I am insanely excited to have the opportunity to review this new book for you. Today, I’m talking about the book Broth and Stock from the Nourished Kitchen by Jennifer McGruther. Jennifer’s website, The Nourished Kitchen, is what got me into traditional foods like homemade stock in the first place. If you’ve never been to her website, and you’re a person who eats food or cooks, ever, you’ve got to go check it out. Do it now, even. I’ll still be here when you’re finished. She has a way of presenting information so that it’s not intimidating; it feels approachable.
This book is the same way. It’s approachable, and more than that, it’s gorgeous. I’m talking, I’m reading the recipes and my stomach is grumbling. The pictures are rustic with soups set against wood grain; the photographs are clear and clean-looking. I want to try all of the recipes. All of them!
I’ve been making broth and stock for three or four years now, so I’m not exactly this book’s target audience. I loved the idea of having a book to refer other people to, though. Anyone who is new to the whole process can easily feel overwhelmed, because this kind of cooking is a process. Making stock takes a lot of time in comparison to modern day American cooking, and the cooking process was a lot for me to wrap my mind around when I first started. This book is perfect for beginners. It gives a history of broth and stock, how to choose meat or bones, how to store stock once it’s made, and more, then it gets into the recipes. I found all of the beginning material to be useful, concise, interesting, and easy-to-read.
After the beginning chapter, the book gives 15 master broth and stock recipes, followed by 46 dishes (mostly soups, but a few other things as well) to make with those master recipes.

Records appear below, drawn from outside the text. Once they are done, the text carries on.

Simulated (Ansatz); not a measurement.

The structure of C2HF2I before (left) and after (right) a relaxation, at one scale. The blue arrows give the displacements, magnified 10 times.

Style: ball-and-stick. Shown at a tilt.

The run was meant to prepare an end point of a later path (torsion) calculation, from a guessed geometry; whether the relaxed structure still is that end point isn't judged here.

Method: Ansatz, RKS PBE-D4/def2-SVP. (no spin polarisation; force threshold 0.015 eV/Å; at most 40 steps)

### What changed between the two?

Because I cannot take gorgeous pictures anymore (one day soon, I hope!), I don’t have any photos to go along with my experience using Broth and Stock, so you’ll have to use your imagination. Go on. It’s good for you; you’ll like it. Imagine the heavy-scented chicken stewing on the stove for hours, penetrating every nook of my home with the promise of the meal to come, the onions sautéing in butter, and the final product, chicken soup, topped with glorious Mexican extras: creamy avocado, crispy tortilla strips, and spicy jalapenos sliced thin full of crunch and bite.
That was fun, wasn’t it?
I made the Yucatan-Style Lime Soup (Sopa de Lima) from page 81 in Broth and Stock. The entire time I was making it, I was like, “This is just a chicken and rice soup. Seriously… it’s just chicken and rice.” When it was all said and done, though, it was unlike any other soup I’ve made. All those touches at the end, including slices of lime that you squeeze over your bowl after you’ve served it, they make a basic soup amazing.
We all enjoyed it, and I have a few more soups lined up for next week.
Here’s the book’s picture of the soup we had:
My photo does the book no justice, but I wanted you to get the idea.
I highly recommend this book to anyone who is interested in making soups from scratch, or who wants to learn why it’s beneficial to make your own stock and broth. I’m going to be hanging onto my copy for dear life, and recommending it to everyone. It’s a fantastic addition to my cooking shelf at home.
I received this book from Blogging for Books in exchange for this review. All opinions contained within this review are my own, and I am in no way obligated to give a positive review.